This project seeks to build awareness of the relationship between farm and non-farm activities in rural economies, focusing on three countries in Southern Africa.
Agricultural development is key to food security and poverty reduction in much of the developing world, including Sub-Saharan Africa. However agriculture is only likely to contribute to sustainable and intensive growth if productivity gains on the ground are matched by growth in non-farm employment.
Rural dwellers are unable to benefit from agricultural development if they are landless, uninvolved in agricultural production, and as they are increasingly displaced by agricultural development.
Therefore rural non-farm employment – linking non-farm employment and agricultural development – plays a vital role in ensuring broad-based, inclusive and sustainable growth. Despite this, the impact of different patterns of agricultural growth on rural livelihoods and poverty are often poorly understood. Furthermore, supporting non-farm employment is often neither an explicit nor a prominent concern of much agricultural policy.
This project aims to examine the institutional and spatial articulation of markets, settlements and employment in three Southern African countries, to create a clearer picture of how agriculture can support a diverse local economics and broad based economic growth. The project findings will be carefully disseminated and workshopped with relevant groups of stakeholders.
Research focus
The project will investigate the spatial and institutional links between agricultural development and non-farm employment in rural sites in South Africa, Zimbabwe and Malawi. The project aims to
- capture data about the spatial, economic and institutional links that connect agricultural development and non-farm employment, including the implications for employment, poverty, vulnerability and food security.

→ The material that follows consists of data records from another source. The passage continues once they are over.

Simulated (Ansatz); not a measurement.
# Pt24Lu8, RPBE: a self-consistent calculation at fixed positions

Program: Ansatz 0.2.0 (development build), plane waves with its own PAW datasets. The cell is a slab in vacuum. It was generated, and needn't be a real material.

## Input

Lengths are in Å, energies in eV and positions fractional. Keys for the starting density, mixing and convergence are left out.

- build an understanding of farm and non-farm livelihoods, by paying attention to the organisation of markets, and functioning of agro-food value chains.
- understand what kinds of agricultural development (scale, capital intensity, value chain governance, local political and administrative institutions) best support inclusive and employment intensive economic growth.
- develop innovative research methodologies for capturing and mapping the links between agricultural and non-farm employment
Methodology
The study will draw on both qualitative and quantitative inquiry and develop new methodological tools. It will focus on carefully mapping actual resource flows between economic actors, and ‘following the money’, the upstream and downstream resource flows that link households and enterprise to each other. This will enable the research to develop a ‘map’ of social and economic networks, analysed using software for mapping social networks.
In an inversion of the usual relationship between qualitative and quantitative inquiry, the second phase of the study will consist of a survey conducted within the initially studied households and enterprises, in order to measure impacts on employment, incomes and food security.
Project aims and audiences
The project aims to increase the awareness and understanding of agricultural development policymakers about the importance of non-farm employment for rural development. By highlighting the differential impacts on non-farm employment of various agricultural development paths, the study aims to put broad-based and employment-rich growth at the centre of the agricultural development agenda.
The study will to contribute to that agenda by highlighting the central role of the spatial organisation of links, networks and institutions in shaping the employment character of the rural non-farm economy.
The study will do this by helping identify guidelines (relating to the mix of farm scales, patterns of spatial integration and the design of planning frameworks) that can promote employment-rich growth in rural areas, so as to enable policymakers and planners (both at high level policy and those officials tasked with in implementation) to find practical answers to rural development challenges.
The project will engage with end-users and policy makers in government, regional bodies, donor agencies and other implementing and policy making bodies to explore and disseminate the implications of the research findings.
Research Team
- Prof Andries Du Toit (PLAAS) is the Principal Investigator (PI).
- Dr Ian Scoones (based Institute for Development Studies in Sussex, UK) and Prof Ben Cousins are the co-PIs.
- David Neves (dneves@plaas.org.za) is the overall project manger at PLAAS, and heads up the South African team.
- Dr Ephraim Chirwa (based at the University of Malawi), and Dr Chrispen Sukume (Zimbabwe) will head up their respective country based work.